There's a terrible problem in retirement investing that concerns how much risk you should take with your retirement funds. It's a seemingly unsolvable financial conundrum of investing in retirement. Let's take a closer look.
On the one hand, you'd like to put all your retirement funds in the bank and keep it safe and secure in FDIC insured accounts. The issue is you will only earn earn 2% on your retirement funds. Let's say you have $500,000 of retirement investment capital. At 2%, the $500,000 would yield you $10,000 annually, not nearly enough for your living expenses. You do some calculations and find out that you would need to also use principal and at the rate you would need to do so, you would exhaust your retirement savings and die broke. On the other hand, you learn about investments that pay 8%. At 8%, the $40,000 a year generated interest income would allow you to not touch your principal. However, the 8% investments carry some risk to your principal. So here's your retirement investing decision: do you keep your money safe in bank accounts with the absolute certainty that you will run out of money and die destitute or do you take the chance of investing for higher returns knowing that it's possible your retirement money might get impaired. When phrased this way, the retirement investing decisions seems to clear up because the former choice is a foregone conclusion of failure while investing for the higher returns may in fact turn out well. The latter choice gives you some probability of retirement investing success.

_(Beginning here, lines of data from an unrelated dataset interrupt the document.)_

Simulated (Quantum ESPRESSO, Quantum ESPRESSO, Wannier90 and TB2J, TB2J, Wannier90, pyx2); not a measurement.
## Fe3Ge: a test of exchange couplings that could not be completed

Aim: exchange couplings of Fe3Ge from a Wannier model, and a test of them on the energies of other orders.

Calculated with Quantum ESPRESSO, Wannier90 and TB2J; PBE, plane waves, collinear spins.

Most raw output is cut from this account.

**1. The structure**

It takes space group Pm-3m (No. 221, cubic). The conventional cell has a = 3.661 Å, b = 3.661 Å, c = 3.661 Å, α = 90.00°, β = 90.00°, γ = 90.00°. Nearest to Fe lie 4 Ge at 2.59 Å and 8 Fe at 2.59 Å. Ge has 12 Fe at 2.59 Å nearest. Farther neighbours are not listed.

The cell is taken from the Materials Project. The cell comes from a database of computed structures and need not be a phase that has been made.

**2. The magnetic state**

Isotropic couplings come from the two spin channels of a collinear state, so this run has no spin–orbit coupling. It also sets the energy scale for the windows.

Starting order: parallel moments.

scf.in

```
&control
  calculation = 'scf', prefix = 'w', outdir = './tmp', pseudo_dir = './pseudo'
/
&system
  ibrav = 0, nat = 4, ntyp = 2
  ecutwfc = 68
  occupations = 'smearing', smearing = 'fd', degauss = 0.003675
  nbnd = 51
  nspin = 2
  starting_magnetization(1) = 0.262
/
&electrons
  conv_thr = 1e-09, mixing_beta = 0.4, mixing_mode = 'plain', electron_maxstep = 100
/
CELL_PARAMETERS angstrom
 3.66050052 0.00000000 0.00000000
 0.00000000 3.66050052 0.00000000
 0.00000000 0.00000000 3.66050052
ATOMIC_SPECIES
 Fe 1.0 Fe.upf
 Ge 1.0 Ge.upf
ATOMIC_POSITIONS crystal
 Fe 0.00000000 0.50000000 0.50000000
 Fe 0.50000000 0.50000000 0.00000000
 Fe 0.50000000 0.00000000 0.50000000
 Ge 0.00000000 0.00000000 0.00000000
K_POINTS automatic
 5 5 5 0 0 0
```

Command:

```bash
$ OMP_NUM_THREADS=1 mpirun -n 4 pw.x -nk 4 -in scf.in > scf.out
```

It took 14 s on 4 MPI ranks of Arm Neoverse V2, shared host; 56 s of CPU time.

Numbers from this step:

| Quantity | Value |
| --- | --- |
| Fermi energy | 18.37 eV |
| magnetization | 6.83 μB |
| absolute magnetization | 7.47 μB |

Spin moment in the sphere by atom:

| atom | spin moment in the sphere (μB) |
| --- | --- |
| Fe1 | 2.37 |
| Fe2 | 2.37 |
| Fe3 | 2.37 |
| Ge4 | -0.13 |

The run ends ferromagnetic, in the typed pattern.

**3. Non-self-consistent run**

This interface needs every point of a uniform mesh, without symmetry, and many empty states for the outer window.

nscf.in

This is an insidious retirement investing problem because the correct solution is counter-intuitive. Let's pretend you are rich and you have $6 million of retirement funds. With $6 million, you can invest your cash in the bank and earn 2% and have $120,000 of yearly income -- more than you need. But as we see in the real situation above, you have $500,000 and cannot live on 2% interest, or $10,000 annually. You have no choice but to take more risk to earn more. If you don't invest for higher returns, your funds will run out before you do. If you invest for higher returns, even though you take on more risk, you at least give yourself a fighting chance of having your money last through your retirement years. So the paradox is that rich people can invest more conservatively.
We often think of rich people as being able to take more risk. In fact, rich people don't need to take more risk as they can tolerate low returns on large amounts of retirement savings. It is those with less robust financial resources who have no choice but to invest more aggressively if they have any hope of having their retirement savings last.
To see the proof of this, please look up the Trinity Study. Without boring you of the technical details, I will supply a summary.
That study by university professors looked at retirement investment portfolios over long periods of time. The most conservative investors who kept 100% of their money in government bonds and withdrew 4% of the principal annually, exhausted their principal in 100% of the cases over all 30-year periods measured (let's assume that 30 years is the potential time that one spends in retirement). However, those that invested 100% in stocks and made the same 4% annual withdrawals, exhausted their principal in only 2% of the cases and met with success (they died with money to spare) in 98% of the cases. So those that accepted more risk with their retirement investment selections (stocks over bonds) fared far better.
The lesson: if you are of modest means with a modest portfolio, erring on the side of caution is your major retirement investing mistake.